Chuck Prophet press photo

Chuck Prophet around the release of his 2007 album Soap and Water.

Interview – Chuck Prophet

– by Shawn Conner

In the annals of Unsung Heroes of Rock ‘n’ Roll, Chuck Prophet deserves a chapter, if not a whole separate book.

Lucinda Williams, Warren Zevon, Kelly Willis, Alejandro Escovedo, legendary Memphis producer Jim Dickinson – Chuck Prophet has work with them all. Indeed, at 43, he’s the American music equivalent of Kevin Bacon – probably more than half of the recording artists in U.S. could be traced to within two or three degrees of the San Franciscan.

But for those with long memories and bigger record collections, Chuck Prophet will always be known as one of the founding members (along with singer/songwriter Dan Stuart) of Green on Red, an alt-country band before there was alt-country. The group’s third record, The Killer Inside Me (1987) is, in this writer’s opinion, a criminally underrated classic; the follow-up, Here Come the Snakes, is no slouch either. And no road trip mix is complete without the all-time greatest road anthem “Gas Food Lodging”, the title track off the group’s second album.

Video – Green On Red live, “Two Lovers/Change”, The Town and Country Club, London, Sept 1992:

Now on his ninth record – his first, Brother Fire, was released in 1990 – Chuck Prophet has a healthy solo career to go with his in-demand writing and guitar-playing talents. His latest, Let Freedom Ring!, has been getting excellent reviews, with the Village Voice going so far as to calling it a kind of alt-country update of Bruce Springsteen‘s Born in the U.S.A. (dark side of the American Dream, blah blah blah).

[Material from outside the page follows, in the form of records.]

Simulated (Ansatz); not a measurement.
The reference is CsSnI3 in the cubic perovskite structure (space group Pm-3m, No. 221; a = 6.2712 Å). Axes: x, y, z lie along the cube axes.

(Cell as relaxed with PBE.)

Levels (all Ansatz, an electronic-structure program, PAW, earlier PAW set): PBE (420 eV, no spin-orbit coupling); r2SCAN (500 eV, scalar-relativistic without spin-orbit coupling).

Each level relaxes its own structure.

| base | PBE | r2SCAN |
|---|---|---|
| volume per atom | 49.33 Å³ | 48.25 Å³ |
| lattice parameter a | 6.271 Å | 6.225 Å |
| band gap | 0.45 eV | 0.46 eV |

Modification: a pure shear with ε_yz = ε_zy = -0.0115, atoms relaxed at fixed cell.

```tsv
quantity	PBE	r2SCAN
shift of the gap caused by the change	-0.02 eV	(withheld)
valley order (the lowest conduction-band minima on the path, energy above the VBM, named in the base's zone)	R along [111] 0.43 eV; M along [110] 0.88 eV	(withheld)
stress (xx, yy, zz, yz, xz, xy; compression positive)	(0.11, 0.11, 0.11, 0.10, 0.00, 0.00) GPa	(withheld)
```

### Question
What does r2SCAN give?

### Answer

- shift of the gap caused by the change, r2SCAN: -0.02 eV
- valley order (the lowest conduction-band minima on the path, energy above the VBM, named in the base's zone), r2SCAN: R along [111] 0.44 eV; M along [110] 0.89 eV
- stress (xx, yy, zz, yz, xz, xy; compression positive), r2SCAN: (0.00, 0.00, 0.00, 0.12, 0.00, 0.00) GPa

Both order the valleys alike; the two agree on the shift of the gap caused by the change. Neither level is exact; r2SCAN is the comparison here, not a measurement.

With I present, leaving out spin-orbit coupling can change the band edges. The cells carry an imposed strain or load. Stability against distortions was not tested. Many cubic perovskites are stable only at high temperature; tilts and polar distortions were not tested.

We reached Prophet at home in San Francisco, a few days before he was scheduled to resume a tour in support of the record with his band the Mission Express, which includes his wife Stephanie Finch.

Shawn Conner: I was just reading this list of your favourite movies you did for the IFC website. There’s one I’d never heard of, the documentary D Tour.

Chuck Prophet: If somebody gives you a list, you have to throw one underdog in there. I think those are the rules. It’s a moral obligation. I probably wrote most of that while I was driving around England when I didn’t really have anything in front of me. I could’ve kept going.

SC: You’ve had some success with song placement in movies and on TV shows.

CP: It’s been great because it’s paid the utility bills. And, you know, it’s also very flattering. But oftentimes with cues in music, people don’t really hear them as the movie goes by.

SC: But then, shows like True Blood [the cable vampire show featured “You Did”, a Prophet song, during the end credits of one episode] must be pretty beneficial.

CP: I felt like that generated a lot of interest.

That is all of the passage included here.